Obama's two most recent Democratic predecessors, Jimmy Carter and Bill Clinton, show two paths. In the Carter version, a smart but self-righteous president never figures out a comfortable modus operandi with Congress – and it was a Democratic Congress back then – and is swept out after one term. Of course, Mr. Carter also presided over crippling events that weren't his fault, beginning with an economically damaging energy crisis and the drawn-out Iranian hostage crisis. But the voters had had enough.

In the Clinton version, a smart and personable but undisciplined president loses his congressional majorities after two years, and after some painful retooling, learns to meet the Republicans partway and wins reelection.

At this point, Obama may seem more like a Carter than a Clinton. It's hard to see him hanging out after hours with a Speaker John Boehner the way President Reagan would invite Democratic House Speaker Tip O'Neill, a fellow Irishman, over for drinks every so often, or secretly consulting with a Republican strategist the way Mr. Clinton did with Dick Morris to learn the art of "triangulation."

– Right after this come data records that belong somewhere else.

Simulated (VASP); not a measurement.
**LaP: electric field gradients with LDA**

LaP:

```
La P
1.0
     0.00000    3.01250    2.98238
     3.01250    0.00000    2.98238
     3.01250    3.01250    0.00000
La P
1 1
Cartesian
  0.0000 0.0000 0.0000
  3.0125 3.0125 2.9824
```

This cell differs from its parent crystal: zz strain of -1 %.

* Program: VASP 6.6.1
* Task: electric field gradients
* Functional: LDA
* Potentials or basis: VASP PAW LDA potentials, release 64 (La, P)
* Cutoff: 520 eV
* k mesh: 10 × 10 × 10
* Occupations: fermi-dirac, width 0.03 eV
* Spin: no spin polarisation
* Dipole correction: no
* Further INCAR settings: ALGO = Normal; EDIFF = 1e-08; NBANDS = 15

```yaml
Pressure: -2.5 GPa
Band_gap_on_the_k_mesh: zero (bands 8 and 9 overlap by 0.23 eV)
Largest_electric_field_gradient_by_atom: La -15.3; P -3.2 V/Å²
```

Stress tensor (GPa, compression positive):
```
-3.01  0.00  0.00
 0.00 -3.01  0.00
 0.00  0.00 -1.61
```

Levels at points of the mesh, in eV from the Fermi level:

Some analysts are not convinced that Obama can reinvent himself after his electoral comeuppance.

Limits to reinvention

"I think voters get a pretty strong set of feelings about a president by this time, and there are limits to how much you can reshape how the public sees you," says Julian Zelizer, a Princeton historian and author of a new book on Carter. "Obama's better opportunity is to focus his fire on the Republicans and present them as the party of extremism that can't govern and has no solutions."

So far, the Republicans' two leaders on Capitol Hill seem to be playing good cop, bad cop. The day after the election, Congressman Boehner echoed Obama as he spoke of working with the president on "the American people's priorities: creating jobs and cutting spending." The next day, Senate minority leader Mitch McConnell (R) of Kentucky doubled down on his insistence that the GOP's top political priority should be to deny Obama a second term.

"The fact is, if our primary legislative goals are to repeal and replace the health spending bill; to end the bailouts; cut spending; and shrink the size and scope of government, the only way to do all these things is to put someone in the White House who won't veto any of these things," Senator McConnell said Nov. 4 in an address at the Heritage Foundation in Washington.

To be sure, the White House itself has put out the message that the next two years will be marked by a combination of cooperation and conflict. Both work to Obama's advantage. The public wants to see the parties working together, but if liberal Democrats see Obama veering too far to the right, he could alienate his base and invite a primary challenge from the left. Already, the name of former Democratic National Committee chair Howard Dean has been floated as a possible contender (and immediately shot down by aides), as has the name of Sen. Russ Feingold (D) of Wisconsin, who lost reelection. A spokesman said Senator Feingold has "no interest" in running.

Challenging Obama would be tricky

Given Obama's unique position in history as the first African-American president, it may be trickier for a fellow Democrat to challenge him the way Sen. Edward Kennedy challenged Carter in 1980, another factor that weakened Carter's reelection bid.

And there are many reasons for Obama to be hopeful about his future. His job approval rating is not too far below 50 percent, and the Republican Party is just as unpopular as the Democrats. A Pew Research Center/National Journal poll released Oct. 25 found majority approval of only two GOP agenda items: allowing more oil and gas drilling off US shores and allowing private accounts in Social Security. Repealing health-care reform came in at 49 percent. Freezing all government spending except for national security won 43 percent support. Conducting major investigations of the Obama administration came in at 42 percent.

The Republicans may overreach, but Obama can't count on that. Instead, he is looking inward. Expect a staff shake-up in the White House. At his Nov. 3 press conference, Obama took responsibility for an economy that has "not made as much progress as we need to make." But he did not apologize for any of the big agenda items – foremost, the economic stimulus and health-care reform – that have caused him so much grief.

Mistakes acknowledged

In a recent New York Times interview, he admitted that he let himself look too much like "the same old tax-and-spend liberal Democrat." He admitted he learned too late that "there's no such thing as shovel-ready projects." And he suggested that he should have allowed the Republicans to "insist on the tax cuts in the stimulus," instead of proposing them himself.

But those are tactical matters, and he faces a big-picture challenge. Come January, to avoid gridlock, he must govern "less like the liberal antithesis of Ronald Reagan and more like the heir to Bill Clinton, whose agenda he has regarded hitherto as excessively compromised and incremental," writes former Clinton policy adviser William Galston.

"No later than his 2011 State of the Union address," adds Mr. Galston, head of governance studies at the Brookings Institution, "we will find out whether Obama possesses the one trait that every successful statesman needs: the ability to adjust to changing circumstances without selling his soul."